Rizka Purwanto

Detecting Phishing Websites with AI

Abstract

Phishing is an essential component of various cyber-attacks as it is often used as the key step in advanced persistent threats. Despite the availability of public phishing detection toolbars and studies in phishing detection systems, the number of attacks has been increasing in the past years, due to the continuous change of attack models for bypassing detection. Thus, it remains a challenge to develop a robust phishing detection system despite the dynamic nature of phishing attacks.

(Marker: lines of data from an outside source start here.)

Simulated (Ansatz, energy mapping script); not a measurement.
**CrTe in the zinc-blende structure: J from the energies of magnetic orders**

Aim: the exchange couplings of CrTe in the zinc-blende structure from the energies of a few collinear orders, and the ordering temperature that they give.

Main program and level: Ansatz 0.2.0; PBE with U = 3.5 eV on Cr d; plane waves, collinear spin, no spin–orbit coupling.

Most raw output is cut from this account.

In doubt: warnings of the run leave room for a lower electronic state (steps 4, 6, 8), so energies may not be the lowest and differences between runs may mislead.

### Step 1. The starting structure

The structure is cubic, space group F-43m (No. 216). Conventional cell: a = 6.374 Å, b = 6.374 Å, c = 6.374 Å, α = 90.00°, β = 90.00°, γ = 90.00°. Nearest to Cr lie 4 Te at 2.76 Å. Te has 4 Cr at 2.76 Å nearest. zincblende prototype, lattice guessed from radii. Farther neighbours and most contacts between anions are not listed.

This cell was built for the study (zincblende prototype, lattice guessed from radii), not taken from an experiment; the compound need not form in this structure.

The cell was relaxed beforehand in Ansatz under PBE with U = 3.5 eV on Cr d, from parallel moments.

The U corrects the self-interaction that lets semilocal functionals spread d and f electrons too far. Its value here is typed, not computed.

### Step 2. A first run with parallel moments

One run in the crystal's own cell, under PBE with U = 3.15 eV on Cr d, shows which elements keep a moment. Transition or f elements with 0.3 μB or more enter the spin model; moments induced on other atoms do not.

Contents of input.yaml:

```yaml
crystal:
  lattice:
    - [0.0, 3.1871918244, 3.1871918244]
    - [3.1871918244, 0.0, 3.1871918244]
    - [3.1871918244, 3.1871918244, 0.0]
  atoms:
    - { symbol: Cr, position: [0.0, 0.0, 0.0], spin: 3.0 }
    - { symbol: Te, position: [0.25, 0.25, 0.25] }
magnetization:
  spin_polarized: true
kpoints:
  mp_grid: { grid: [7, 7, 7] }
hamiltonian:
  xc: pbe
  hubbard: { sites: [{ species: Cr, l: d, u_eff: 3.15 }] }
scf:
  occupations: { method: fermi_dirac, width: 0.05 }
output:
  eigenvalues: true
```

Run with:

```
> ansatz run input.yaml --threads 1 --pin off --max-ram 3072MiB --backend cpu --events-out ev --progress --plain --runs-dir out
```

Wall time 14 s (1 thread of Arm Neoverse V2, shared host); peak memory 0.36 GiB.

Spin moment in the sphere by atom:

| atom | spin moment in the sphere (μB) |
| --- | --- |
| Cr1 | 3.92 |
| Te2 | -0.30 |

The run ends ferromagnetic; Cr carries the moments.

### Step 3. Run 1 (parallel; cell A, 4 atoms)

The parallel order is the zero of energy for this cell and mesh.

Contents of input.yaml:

To tackle this issue, a feature-free method for detecting phishing websites is proposed using the Normalised Compression Distance (NCD) which measures website similarity by compressing them, eliminating the need to perform any feature extraction nor any reliance on a specific set of website features. This method examines the HTML source codes of Web pages and computes their similarity with known phishing websites. It has been shown in the study that content-based methods can perform better phishing detection than image-based methods due to the robustness against website design modifications. In this approach, the use of the Furthest Point First algorithm to perform phishing prototype extractions is proposed, in order to select instances that are representative of a cluster of phishing web pages. We also introduce the use of an incremental learning algorithm as a framework for continuous and adaptive detection without re-performing new feature extraction when concept drift occurs and develop a general architecture for a phishing detection system, that can be deployed on an organisation’s email and web servers, and on cloud services.

Bio

Rizka Purwanto is currently a PhD student at the School of Computer Science and Engineering at the University of New South Wales (UNSW) and a recipient of the UNSW University International Postgraduate Award (UIPA) scholarship. Her research interests mainly include cybersecurity and artificial intelligence, specifically on how to make the Web more secure using deep learning or machine learning methods. Prior to her PhD study, she worked as a software engineer at Sense Health and Life Trading Sydney.